[Date Prev][Date Next][Thread Prev][Thread Next][Date Index][Thread Index]

Re: WG: average word length in VMS



Brian Eric Farnell wrote:
>   There has
> to be a more decisive way to fingerprint a language than entropy
> vs avg. word length.

Letter frequency comes immediately to the mind.
(Why am I posting the obvious? My brain must have
gone soft -- next I am going to mention digraph
frequency and triumphantly add "and trigraphs  too!")

>  Again, in line with my idea to translate
> the text into a different format, what if a relative value of
> 'phonosyntactic oddity' were assigned to each VMS token,
> wouldn't we be able to see a pattern that reflected the
> language's outside influences that would help ID it?
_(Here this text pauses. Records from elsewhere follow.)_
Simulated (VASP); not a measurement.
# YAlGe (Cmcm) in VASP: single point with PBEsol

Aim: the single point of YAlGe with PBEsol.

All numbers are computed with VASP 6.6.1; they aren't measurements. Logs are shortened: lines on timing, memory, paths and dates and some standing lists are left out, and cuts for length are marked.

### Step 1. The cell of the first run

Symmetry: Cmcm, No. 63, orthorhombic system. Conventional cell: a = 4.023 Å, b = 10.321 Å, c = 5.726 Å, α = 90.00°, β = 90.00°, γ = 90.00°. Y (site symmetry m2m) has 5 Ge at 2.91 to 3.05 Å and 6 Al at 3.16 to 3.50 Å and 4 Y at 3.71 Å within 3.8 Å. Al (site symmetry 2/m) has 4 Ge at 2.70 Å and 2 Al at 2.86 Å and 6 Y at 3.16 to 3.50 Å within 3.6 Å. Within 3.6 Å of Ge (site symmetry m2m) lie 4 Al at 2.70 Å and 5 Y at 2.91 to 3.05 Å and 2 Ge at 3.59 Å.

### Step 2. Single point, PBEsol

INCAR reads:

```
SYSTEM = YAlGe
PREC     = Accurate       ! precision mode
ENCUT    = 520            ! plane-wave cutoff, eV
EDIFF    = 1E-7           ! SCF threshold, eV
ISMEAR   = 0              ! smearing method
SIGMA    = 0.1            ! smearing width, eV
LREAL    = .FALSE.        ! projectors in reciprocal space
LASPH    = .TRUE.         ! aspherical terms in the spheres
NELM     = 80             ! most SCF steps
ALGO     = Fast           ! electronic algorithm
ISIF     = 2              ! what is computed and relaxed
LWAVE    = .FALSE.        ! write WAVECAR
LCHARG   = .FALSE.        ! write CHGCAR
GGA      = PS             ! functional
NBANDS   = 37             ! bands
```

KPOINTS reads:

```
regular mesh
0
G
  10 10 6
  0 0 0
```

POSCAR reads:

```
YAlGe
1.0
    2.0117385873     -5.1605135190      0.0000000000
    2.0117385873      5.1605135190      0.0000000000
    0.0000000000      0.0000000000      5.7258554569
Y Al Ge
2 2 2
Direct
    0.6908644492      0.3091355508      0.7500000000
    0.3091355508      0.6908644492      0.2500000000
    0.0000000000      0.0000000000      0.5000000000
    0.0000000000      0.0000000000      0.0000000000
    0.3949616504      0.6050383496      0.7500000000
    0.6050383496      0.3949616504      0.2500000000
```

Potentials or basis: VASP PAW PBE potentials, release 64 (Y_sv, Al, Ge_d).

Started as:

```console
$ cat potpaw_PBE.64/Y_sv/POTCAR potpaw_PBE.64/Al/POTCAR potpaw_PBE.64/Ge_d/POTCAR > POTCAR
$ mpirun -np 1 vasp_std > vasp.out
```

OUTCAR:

Er... phonosyntactic oddity? You mean the way in which
the letters or groups of letters presumably representing
sounds combine together? Jorge Stolfi has done that and
he has come up with something which looks very much like
Chinese -- the infamous "Chinese hypothesis". It sure 
does look the spit and image of Chinese to me. The trouble
is: 

1. Assuming that it is Chinese, which variety of Chinese?
   There are dozen of varieties of Chinese, all really
   different languages, mutually unintelligible. Plus,
   four hundred years ago they were certainly rather
   different from what they are today.

2. It is not necessarily Chinese. My pet "serious" theory
   (no tongue in cheek for once) is an extinct language
   isolate, just like Basque, or Etruscan, but of course
   totally unrelated to either, and which happened to
   have a phonological  structure reminiscent of Chinese.
   I am persuaded that there were hundreds of such languages
   in Europe alone once. In other words, that the linguistic
   picture was very much like Papua New Guinea now. If you
   are after secrecy, it is a much better "cipher" than
   anything available at the time. A "Navaho code", as it were.